SW Player Review 2018/19 – The Strikers

Ah, the final instalment of a series that in truth has taken far too long to write. It’s not like I don’t have other stuff on though, hence this coming a good three weeks after my look at the keepers.

You’ll never win the league without a 20-goal striker. That’s a ‘fact’ I heard before the season started. It’s a maligned role in my opinion, one in which the only way to silence critics is to score goals and even then, make sure they’re not all from 12-yards.

We’ve not had a player that bagged 20 in a season since Ben Tomlinson (a season we didn’t win the league) and we’ve only had three since the early nineties who reached that magical mark (the other two being Simon Yeo and Gareth Ainsworth). 

This season was no different either and the four players who I class as ‘strikers’ finished the season with a league total of 25 (33 in all competitions). If you were to take penalties away, our four strikers barely broke 15 goals from open play.

Still, we won the league, so I guess we did something right!

Here’s my look at our strikers and why in some instances, they shouldn’t be judged on goals alone.

John Akinde

Courtesy Graham Burrell

May as well wade straight into the argument hadn’t we? Even sat around the table on Sunday night, celebrating the Imps’ first Football League title in my lifetime, we were having the John Akinde debate.

It surprises me that we still have to defend big John, ‘we’ being those who see exactly what he brings to the side. I think he got better as the season went on, which for anyone who saw him against Exeter might seem hard to believe. The fact is we’ve played him in a very different role to the one he played at Barnet.

He was part of a two man strike force for the Bees, which meant he was often the runner off a big man. We have seen that used to effect in some matches this season, but in the main he’s been the target man and the runner in one.


How often did he look isolated? You know why that is? He was. Not his fault, but it reflected in his goal tally


We won the league this season because our away from eclipsed our home form. Last season we won four fewer away from home and lost three more. My firmly held belief is John Akinde is the difference. 

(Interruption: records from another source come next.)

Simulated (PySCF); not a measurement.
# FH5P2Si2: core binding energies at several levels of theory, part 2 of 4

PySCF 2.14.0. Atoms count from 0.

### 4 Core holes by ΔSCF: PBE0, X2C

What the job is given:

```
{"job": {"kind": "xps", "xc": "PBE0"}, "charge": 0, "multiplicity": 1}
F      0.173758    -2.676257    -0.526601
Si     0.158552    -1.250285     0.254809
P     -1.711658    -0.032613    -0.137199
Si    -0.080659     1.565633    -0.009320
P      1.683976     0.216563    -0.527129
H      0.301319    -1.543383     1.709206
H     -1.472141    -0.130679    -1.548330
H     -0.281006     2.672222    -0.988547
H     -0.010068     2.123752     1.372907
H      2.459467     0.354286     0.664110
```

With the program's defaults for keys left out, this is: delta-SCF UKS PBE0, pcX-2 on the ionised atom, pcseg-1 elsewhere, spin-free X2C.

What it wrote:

Away from home we need to play a more counter-attacking game. Last year, if we wanted to break at speed, we went long to Matt Rhead and got Matt Green around him. That took up two players and left us less compact at the back. This season, John performed both tasks. We could have ten behind the ball where needed, and get out to John who would be able to carry it away.

How often did he look isolated? Often? You know why that is? He was. Not his fault, but it reflected in his goal tally. However, that isolation was often part of the plan, with his ‘partner’, often McCartan, looking to occupy the last midfielder as well as get forward.

We conceded five fewer goals way from home than last season and scored 12 more. That’s where the league was won and lost.